This topic describes how to use Spark Streaming SQL to perform data analysis and interactive development on the LogHub data source.
CREATE TABLE syntax
CREATE TABLE tbName(columnName dataType [,columnName dataType]*)
USING loghub
OPTIONS(propertyName=propertyValue[,propertyName=propertyValue]*);
Table schema
When you create a LogHub data table, you must explicitly define the fields in the
data table. Custom field names in the table schema must be the same as key names in
Log Service.
spark-sql> CREATE TABLE loghub_table_test(content string)
> USING loghub
> OPTIONS(
> endpoint="sls.aliyuncs.com",
> access.key.id="yHiu*******BG2s",
> access.key.secret="ABctuw0M***************iKKljZy",
> sls.project="test",
> sls.store="myInstance");
spark-sql> DESC loghub_table_test;
content string NULL
Time taken: 0.436 seconds, Fetched 1 row(s)

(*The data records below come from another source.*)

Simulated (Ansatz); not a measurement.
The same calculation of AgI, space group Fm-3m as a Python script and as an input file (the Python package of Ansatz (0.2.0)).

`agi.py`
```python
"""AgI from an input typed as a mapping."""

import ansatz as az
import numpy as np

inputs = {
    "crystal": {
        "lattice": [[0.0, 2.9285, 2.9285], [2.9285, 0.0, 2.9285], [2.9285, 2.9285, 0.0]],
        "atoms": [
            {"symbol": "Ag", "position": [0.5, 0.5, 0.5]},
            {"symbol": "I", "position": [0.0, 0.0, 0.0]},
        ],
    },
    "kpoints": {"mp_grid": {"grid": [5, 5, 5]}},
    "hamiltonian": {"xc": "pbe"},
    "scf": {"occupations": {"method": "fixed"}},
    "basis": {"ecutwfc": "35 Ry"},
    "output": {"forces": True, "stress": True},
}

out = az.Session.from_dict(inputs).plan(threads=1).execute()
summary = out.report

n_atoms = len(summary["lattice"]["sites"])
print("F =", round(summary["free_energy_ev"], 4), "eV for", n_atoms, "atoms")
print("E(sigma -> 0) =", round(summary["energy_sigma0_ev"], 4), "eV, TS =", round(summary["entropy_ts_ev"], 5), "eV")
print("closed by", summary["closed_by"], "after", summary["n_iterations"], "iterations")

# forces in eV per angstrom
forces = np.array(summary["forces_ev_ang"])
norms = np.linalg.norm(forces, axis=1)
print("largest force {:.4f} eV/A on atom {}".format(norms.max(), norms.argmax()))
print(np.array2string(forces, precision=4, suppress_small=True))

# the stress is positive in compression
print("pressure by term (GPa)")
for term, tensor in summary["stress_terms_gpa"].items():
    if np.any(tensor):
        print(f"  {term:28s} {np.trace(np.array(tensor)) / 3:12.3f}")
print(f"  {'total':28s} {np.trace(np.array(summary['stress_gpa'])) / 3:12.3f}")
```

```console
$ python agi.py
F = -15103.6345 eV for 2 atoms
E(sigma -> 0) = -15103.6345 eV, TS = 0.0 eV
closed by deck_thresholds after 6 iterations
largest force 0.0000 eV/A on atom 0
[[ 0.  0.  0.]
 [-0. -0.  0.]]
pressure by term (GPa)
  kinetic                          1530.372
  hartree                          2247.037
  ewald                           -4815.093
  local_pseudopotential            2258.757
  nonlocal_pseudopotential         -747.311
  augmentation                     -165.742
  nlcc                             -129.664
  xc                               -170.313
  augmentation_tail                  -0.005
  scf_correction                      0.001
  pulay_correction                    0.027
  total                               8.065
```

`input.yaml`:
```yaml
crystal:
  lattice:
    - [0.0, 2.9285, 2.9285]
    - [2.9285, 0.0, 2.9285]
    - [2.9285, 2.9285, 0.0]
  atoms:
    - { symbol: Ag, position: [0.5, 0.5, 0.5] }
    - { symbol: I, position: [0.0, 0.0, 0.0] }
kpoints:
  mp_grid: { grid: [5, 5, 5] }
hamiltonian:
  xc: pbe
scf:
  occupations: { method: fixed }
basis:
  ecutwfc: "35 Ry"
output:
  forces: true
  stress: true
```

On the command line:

CREATE TABLE syntax, with no schema specified:
spark-sql> CREATE TABLE loghub_table_test
> USING loghub
> OPTIONS
> (...)
spark-sql> DESC loghub_table_test;
__logProject__ string NULL
__logStore__ string NULL
__shard__ string NULL
__time__ string NULL
__topic__ string NULL
__source__ string NULL
__value__ string NULL
__sequence_number__ string NULL
Time taken: 0.436 seconds, Fetched 1 row(s)
Parameters
Parameter | Description | Required |
---|---|---|
endpoint | The endpoint of the Log Service API. | Yes |
access.key.id | The AccessKey ID. | Yes |
access.key.secret | The AccessKey secret. | Yes |
sls.store | The name of the Log Service project. | Yes |
sls.project | The name of the Logstore. | Yes |
The LogHub schema is optional for EMR SDK 2.0.0 or later. The following table describes
relevant parameters.
Parameter | Type | Description |
---|---|---|
__logProject__ | STRING | The name of the Logstore. |
__logStore__ | STRING | The name of the Log Service project. |
__shard__ | STRING | The shard of the Logstore. |
__time__ | STRING | The time when the log entry was created. |
__topic__ | STRING | The topic of the log. |
__source__ | STRING | The source IP address of Log Service. |
__value__ | STRING | The content of Log Service, in the JSON format. |
__sequence_number__ | STRING | The sequence number of the record. This field can be specified only when appendSequenceNumber is set to true. Default value: NULL. |